20130808 - Runtime Recompile Reloaded


Prior posted a technique which used shared objects (Linux) or dynamic link libraries (Windows). This technique required a copy of the global data on reload so that fast RIP relative addressing could be used on x86-64. Here is something better, something much closer to the metal.

Bypassing DLLs and SOs
This new technique is simple. Instead of using a DLL/SO, just generate a raw binary and load the binary to a fixed memory address in the address space of the application. Setup an uninitialized global data section at another fixed memory address. The binary can return back to the loader which can then reload a new binary and call back in keeping existing data. Fast instant edit/compile/test loop!

The x86-64 ISA takes an extra instruction byte cost for 32-bit absolute addressing (the SIB byte). RIP (instruction) relative addressing is one byte shorter and still has a +/- 2GB range when using a 32-bit immediate offset. Given that DLLs/SOs are loaded at a variable offset at runtime, using a fixed memory segment would incure an extra byte tax for instructions reading globals. This method of avoiding DLLs/SOs and going direct to raw binaries (loaded at fixed addresses) insures that globals can be fetched with faster RIP relative addressing.
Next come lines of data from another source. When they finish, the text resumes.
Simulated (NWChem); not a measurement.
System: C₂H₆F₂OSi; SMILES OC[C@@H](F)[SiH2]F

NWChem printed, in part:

Another side effect of this fixed address is that code and data from the fixed global data section can use 32-bit pointers safely. Clearly OS and external libs can still generate pointers which would require 64-bits.

The Basics
This leverages gcc features (gcc is easy on Windows via a MinGW install). First an example loader. Showing Linux examples here because they are easier to understand. Start with a mini shell application which loads a binary. Leverage the ability to mmap() or VirtualAlloc() to a fixed memory address with READ, WRITE, and EXECUTE permissions. On Linux, 0x40000000 works well. On Linux x86-64, 2MB aligned and 2MB multiple sized mappings get auto promoted to large pages which reduces system overhead (less TLB pressure, less page table memory, etc). This example will follow that practice. Only covering how to load the first time here. Loading a new binary again can easily be done when the StartF entry function returns.

typedef void (*StartF)(void);

// FIRST MAP MEMORY AT FIXED ADDRESS
int* adr = (int*)mmap((void*)0x40000000,2*1024*1024,
PROT_READ|PROT_WRITE|PROT_EXEC,
MAP_FIXED|MAP_PRIVATE|MAP_ANONYMOUS,0,0);

// PERSISTANT FIXED DATA SEGMENT STARTS AT 1MB IN
int* adr2 = adr + (0x100000/4);
adr2[0]=1234;
printf("%d\n",adr2[0]);

// LOAD THE BINARY FROM A FILE
int h=open("Binary.LinuxI64",O_RDONLY);
read(h,(void*)adr,1024);

// CALL THE ENTRY FUNCTION
((StartF)adr)();
printf("%d\n",adr2[0]);


Generating the Binary from C Code
Same as last time (and not shown in this example), the loader would pass a pointer to dlsym() or GetProcAddress() to the binary so that the binary can fetch pointers to symbols in libraries like GL or X11 which get linked to the loader. The binary gets linked to nothing. Here is an example program, where the fixed memory segment is called ".ram".

// THIS MUST BE THE FIRST LINE OF THE FILE
__asm__ ("jmp start\n");
// DEFINE LAYOUT OF GLOBAL MEMORY
typedef struct { unsigned int a; } RamT;
// DECLARE UNINITIALIZED GLOBALS IN A USER DEFINED SECTION
static RamT ram __attribute__((section(".ram")));
// ENTRY POINT OF PROGRAM
void start(void) { ram.a=5678; }


Unlike standard C, on first load, anything in the "ram" structure would not be pre-zeroed unless the loader manually zeroed the section.

Compiling is done directly to an object file. For example,

gcc MyProgram.c -o MyProgram.o -c -std=gnu99 -O3 -fomit-frame-pointer -msse -msse2 -msse3 -march=nocona -ffast-math -mno-ieee-fp -mfpmath=sse -fno-exceptions -fno-asynchronous-unwind-tables -fno-zero-initialized-in-bss -nostdlib

Inspecting the sections of this object file can be done via,

objdump -h MyProgram.o

The magic happens at link time. Leverage gnu ld to link to a raw binary using a linker script,

ld -TLink.LinuxI64 MyProgram.o

Here is the Link.LinuxI64 linker script which works for this example,

OUTPUT(Binary.LinuxI64)
OUTPUT_FORMAT(binary)
OUTPUT_ARCH(i386:x86-64)
SECTIONS
{
. = 0x40000000;
.text : { *(.text); *(.data); *(.rodata*); *(.bss); }
. = 0x40100000;
.ram : { *(.ram); }
/DISCARD/ : { *(.note*); *(.comment); }
}


Inspecting the disassembly of Binary.LinuxI64 can be done via,

objdump -D -b binary -mi386:x86-64 Binary.LinuxI64